While most of the 800 to 1,000 people who attend each week are there to cheer on their children as they play soccer in the fall and flag football in the winter, you may find some who are just there for the pulled pork barbecue.

And who could blame them or the parents who see the barbecue as a major bonus? The pork is slow-roasted in a wood-burning smoker the better part of each Friday, before it gets tightly wrapped up to “sit in its goodness” for a while before being chopped up for sandwiches and pork nachos for the evening’s games.

For just $5 you can get a pulled pork sandwich, chips and a drink. So affordable, right? Pay attention to the bottle of sauce there on the concession stand counter. You’ll want to pour some of that tasty sauce on your sandwich like all the locals do. Some call it Game Day Sauce and some call it Trinity Sauce, but everyone agrees it’s delicious.

“Bottom line is it’s God. I can’t explain it. I couldn’t plan any of this the way it happened. I don’t think barbecue is something that every church needs to tackle, but it works here in Keystone.”

Clay Robinson Pastor to Children and Families, Trinity Baptist Church, Keystone Heights

Behind the sports league, the barbecue and the sauce is Clay Robinson, the church’s pastor to children and families, who’s also known as – what else – the pastor of barbecue. The barbecue sandwiches – along with the ribs and roasted pork butts he sells to University of Florida Gator football fans prior to home games – not only helps support the sports and children’s ministries, but other things too like camp for his referees and prizes like fishing trips for the church’s ministry to children. For the recent Florida-Georgia matchup, he and his barbecue crew sold a record 92 slabs of ribs!

While Robinson has become well known around town for his barbecue skills, he gives all the credit to God.

“Bottom line is it’s God,” he said “I can’t explain it. I couldn’t plan any of this the way it happened. I don’t think barbecue is something that every church needs to tackle, but it works here in Keystone.”

In addition to ball games, funerals and other church events at Trinity, Robinson also often prepares barbecue for the high school football teams, back-to-school events for teachers and the like. He said barbecue opens doors that normally wouldn’t be open to a pastor.

But it hasn’t always been this way. Originally from South Carolina, Robinson kind of just stumbled into the barbecue arena after he became Trinity’s children’s pastor about 10 years ago. After moving to Florida, he was missing the good barbecue from South Carolina he had grown up with, so he started making his own.

“I never cooked barbecue until I moved here. I had to learn how to do it. YouTube and stubbornness will get you a long way,” he said with a laugh. “I thought about calling it homesick barbecue, but having the word ‘sick’ in your food title is not a good PR move.”

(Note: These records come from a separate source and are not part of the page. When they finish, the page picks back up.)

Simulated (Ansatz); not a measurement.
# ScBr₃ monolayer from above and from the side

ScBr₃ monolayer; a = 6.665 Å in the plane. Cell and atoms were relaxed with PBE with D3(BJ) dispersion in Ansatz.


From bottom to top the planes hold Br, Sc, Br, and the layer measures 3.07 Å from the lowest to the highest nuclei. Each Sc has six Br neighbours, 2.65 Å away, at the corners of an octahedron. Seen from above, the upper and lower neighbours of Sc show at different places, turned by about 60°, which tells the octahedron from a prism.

There are no shortcuts when it comes to good barbecue. He and volunteers from his church smoke the meat each Friday. “There’s no gas. There’s no set it and forget about it. You watch it the whole time.”

And his barbecue crew is made up of men of all ages from his church. Some guys will bring him the trees to be used for the smoker, and some young guys will cut up the wood and still others will stack it. He’s got several guys in their 70s who stay up with him during the cooking process and help him throw logs on the fire while they tell stories.

Game days for Robinson and his crew typically run from 6 a.m. – when he lights the smokers and gets the meat ready – until 10 p.m. after the last games and cleanup.

“I got guys that help me with everything. This gives everyone an avenue of service they wouldn’t normally have, but it’s definitely needed,” he said. “It would be missed if it went away.”

A church member’s funeral spurred his barbecue ministry. He prepared the barbecue for a benefit for the family and sold out quickly. Another church member invited him to lunch a few days later and presented him with a check, suggesting he buy himself a grill and start a barbecue ministry that he could tie in with the sports ministry.

“The only bad thing that came out of that was I bought one that was too small,” he said. “I bought the mid-sized model, and I should have bought the Cadillac.”

At first, he started doing the barbecue for the first and last games of the season. It was so good and so popular that they started doing it every weekend at the games, and it just grew to doing it at church events, funerals, school and community events and more.

He says the barbecue has helped increase attendance at the games. “They come to watch the kids play and to eat,” he said, noting there’s about 225 students playing ball each season. “There’s no excuse not to come watch the kids play.”

And then there’s the sauce. The secret is definitely in the sauce, as they say, because people can’t seem to get enough of it.

“What we’re really known for is our barbecue sauce that I make. It’s a sweet mustard sauce,” he said, like the South Carolina sauce he’s used to. “It’s a little sweeter because everybody in Florida likes it that way. We put it on our ribs, and it’s the only sauce we put out at the ball games. I give jars of sauce away as a teacher appreciation gift instead of other things that people throw away.”

These days he uses two Lang BBQ Reverse Flow Smokers – an 84-inch and a 60-inch that he bought used. These top-of-the-line smokers can be pricey, but sellers cut him a deal when they learned he was a pastor using these for his church.

Robinson said he came to Trinity knowing he would be over the children’s and sports ministries but had no idea about the barbecue.

“We all know the best ministries are the ones that God has put together. You just try to walk in them and see where they go,” he said. “Everything just came together. It’s just been a slow revealing of what works out there and what God’s done out there. It’s been very cool.”